Espírito Santo lies along the Atlantic coast between Bahia and Rio de Janeiro and is bordered to the west by Minas Gerais. Portuguese colonists established the state capital, Vitória, in 1551. They built the city an island to protect it from raids by indigenous peoples and attacks by the French and Dutch.
Residents of Espírito Santo are called ‘Capixaba’, a Tupi word meaning ‘corn hair’. The name is thought to refer either to the blond hair of the European invaders or to the widespread corn (Zea mays) plantations around Vitória. As with other coastal states, sugarcane was the most important export until the nineteenth century, when coffee took over.

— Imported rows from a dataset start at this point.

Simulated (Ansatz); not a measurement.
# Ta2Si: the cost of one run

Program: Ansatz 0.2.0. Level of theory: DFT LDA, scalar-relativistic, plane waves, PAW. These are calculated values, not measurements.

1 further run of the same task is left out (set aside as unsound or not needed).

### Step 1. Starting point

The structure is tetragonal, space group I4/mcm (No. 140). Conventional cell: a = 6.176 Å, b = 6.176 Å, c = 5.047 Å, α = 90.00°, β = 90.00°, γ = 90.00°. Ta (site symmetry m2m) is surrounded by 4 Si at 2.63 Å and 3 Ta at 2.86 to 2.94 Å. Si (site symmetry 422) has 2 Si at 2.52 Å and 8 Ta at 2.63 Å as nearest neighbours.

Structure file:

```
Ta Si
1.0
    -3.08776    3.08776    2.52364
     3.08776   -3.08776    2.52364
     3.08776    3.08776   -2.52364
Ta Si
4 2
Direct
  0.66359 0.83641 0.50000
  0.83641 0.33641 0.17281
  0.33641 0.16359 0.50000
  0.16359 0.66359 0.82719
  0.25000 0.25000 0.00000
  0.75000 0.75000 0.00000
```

Espírito Santo is one of Brazil’s smaller states — about the same size as Estonia — but the second-biggest coffee producer in the country, producing 19.1 million bags in 2020–21 compared with 34.8 million in Minas Gerais (USDA 2021). Around 75% of the coffee grown in the state is conilon, or Coffea canephora. Conilon was introduced in 1912, and its production in the state expanded dramatically during the coffee price crisis of the 1960s (Sales et al 2013). Today, Espírito Santo alone produces about 20% of the world’s supply of conilon.
Coffea arabica, meanwhile, is grown in the highlands to the south and west of the state, in a region called Montanhas do Espírito Santo. In Chapter 4 we will introduce another arabica-producing region, Caparaó, which straddles Minas Gerais and Espírito Santo.